Interestingly, despite the fact the characters speak with gibberish voices, it sounded weird not ducking other sounds for them. Before the fact I assumed it wouldn't matter what with their voices not containing any explicit information, but not focusing on their voices whilst they are "speaking" makes what they are saying (i.e. what you are reading) feel inconsequential. I guess that's a nice example of sound having an impact on your perception, and highlights the importance of mixing.
Other functionality which has an effect on the mix is auto-reduce on specified looping sounds so that after, say, 15 seconds from initial event trigger a loop will be turned down by a given amount over, say, 30 seconds so that it makes an impact and then disappears. That's hard-coded.
In terms of mixing time, as is typical, it was just me, and I mixed in the same room as the audio was developed in. I tested the mix on other setups in the studio as well as taking a test kit home to try it out in a real-world environment, taking notes on things that could be improved. The mix was a constant iterative process throughout development with a couple of days during master submission dedicated to final tweaks."
Sword (2007) PS3
Tom Colvin, audio director, Ninja Theory
"Heavenly Sword also used FMOD. FMOD provides the ability to create a hierarchical bus structure as described in the section above. Each bus can have its own volume and pitch values, which can be modified in real-time. At the time, FMOD had some performance constraints related to the number of sub-buses within the bus structure, so we tried to keep the hierarchy as simple as possible.
The Ninja Theory tools team built our own proprietary GUI, which allowed us to configure mix snapshots, and adjust the mix in real-time. We were able to prevent the game from updating the mix if desired, so we could play with a mix template without the game suddenly changing the mix on us while we were working. We also had an in-game onscreen debug UI that showed us what mix templates were active, their priorities and so on.
Mixer snapshots were largely activated and deactivated by scripted events. This was one of the weaknesses of the mix system -- the game scripts were not the easiest things to work with -- they obviously couldn't be changed while the game was running, and reboot times were long, so it was pretty time consuming getting the mix templates to switch on and off in the right places.
We decided to set up a blanket set of empty templates before the mix session, so we wouldn't have to spend time actually getting the templates to switch on and off whilst mixing. This constrained the scope of the mix somewhat.
NT's audio coder (Harvey Cotton) devised a snapshot priority system, which simplified implementation a great deal. The priority system made sure that the snapshot with the highest priority was the one you actually hear. Here's an example of how this would work. You're in a combat section of the game, and you perform one of the special moves, and then pause the game during this special move -- what would happen with the mix system?
A default low priority mix would always be active. When the special move was initiated, a higher priority "special moves" template would be activated (we used scripted events fired from animations to do this.) When the user pressed pause, the pause mix would activate, and having the highest priority, would then take over from the special move mix.

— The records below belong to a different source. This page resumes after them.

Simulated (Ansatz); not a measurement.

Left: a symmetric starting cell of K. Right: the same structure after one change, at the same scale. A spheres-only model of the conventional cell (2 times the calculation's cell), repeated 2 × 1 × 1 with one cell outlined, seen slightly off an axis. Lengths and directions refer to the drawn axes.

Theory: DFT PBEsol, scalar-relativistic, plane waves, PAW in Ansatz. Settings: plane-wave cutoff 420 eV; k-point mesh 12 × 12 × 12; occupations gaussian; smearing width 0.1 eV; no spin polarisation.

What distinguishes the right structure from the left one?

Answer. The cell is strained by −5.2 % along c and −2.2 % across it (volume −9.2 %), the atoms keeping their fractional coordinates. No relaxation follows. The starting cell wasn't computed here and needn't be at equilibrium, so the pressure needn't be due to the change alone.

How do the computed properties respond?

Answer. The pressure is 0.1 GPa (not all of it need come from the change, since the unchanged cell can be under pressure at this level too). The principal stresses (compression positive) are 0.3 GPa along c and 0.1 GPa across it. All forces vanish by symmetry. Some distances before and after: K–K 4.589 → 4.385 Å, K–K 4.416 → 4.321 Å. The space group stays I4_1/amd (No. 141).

At this point, three different mix templates are "active", but only one is audible. The game is un-paused, and we move back to the next lowest priority template, the special move ends, and we move back to the default. The priority system is important because it prevents you from needing to store the game's previous mix state, in order to return to it once any given scenario has finished.
Throughout development we constantly checked the mix on as many setups as possible -- a reasonable spec TV, our own dev-monitors, crappy PC speakers, etc. During mastering, we had a week to set up the final mix templates. The mixing environment was a calibrated mix room. Our one week of mixing didn't really feel like enough. There were all sorts of content changes we wanted to make at the mix stage, which just weren't possible due to time constraints."
Game Mixing: The Next Five (to Ten) Years
I was going to call this section 'The Next Five Years", but looking back over the last five years, I am reminded how glacial progress seems to be in these areas. If all this stuff happened in the next three years, our jobs as sound designers would be awash with exciting new possibilities and endless high quality sonic possibilities, but wait... slow down, slow down....
I would like to explore some of the areas where I see video game mixing heading in the next few years. There are certainly a great many opportunities, and many ways to go about integrating new features and techniques. In many respects it is the types of games themselves that will push these requirements. The richer the visuals and the more control over visuals that is gained over the coming years, we will see an undoubted increase on the focus of sound.
Establishing a Reference Listening Level for Games
Work is already underway in this area. For some years now it has been impossible to know the recommended reference listening level to mix a game at. It could be either 85dB, the same as that of theatrical movie releases, or 79dB, the same as DVD remixes or TV, or just match the output of a competitive game.
The first is designed specifically for films to be heard in a theatrical context, the second is designed to reconfigure the mix to a home environment, specifically to allow dialogue, that while in a theatre and played loud can be clearly heard, is lost and less audible in the home environment. Typically there is slightly less dynamic range in a home entertainment mix for this reason, and a great deal of dynamic range in a theatrical mix, but these two mixing systems depend solely on the playback levels of the content being either 85 or 79.
Common sense would suggest that games should match the same output levels of DVD movies. However, games tend to have much longer moments of loudness, or action, in them than movies, which typically have a story dynamic of dialogue, action, dialogue. With racing games or action games in particular, the narrative dynamic is far more intense for longer, and so it is arguable that 79dB could be established for game reference listening levels.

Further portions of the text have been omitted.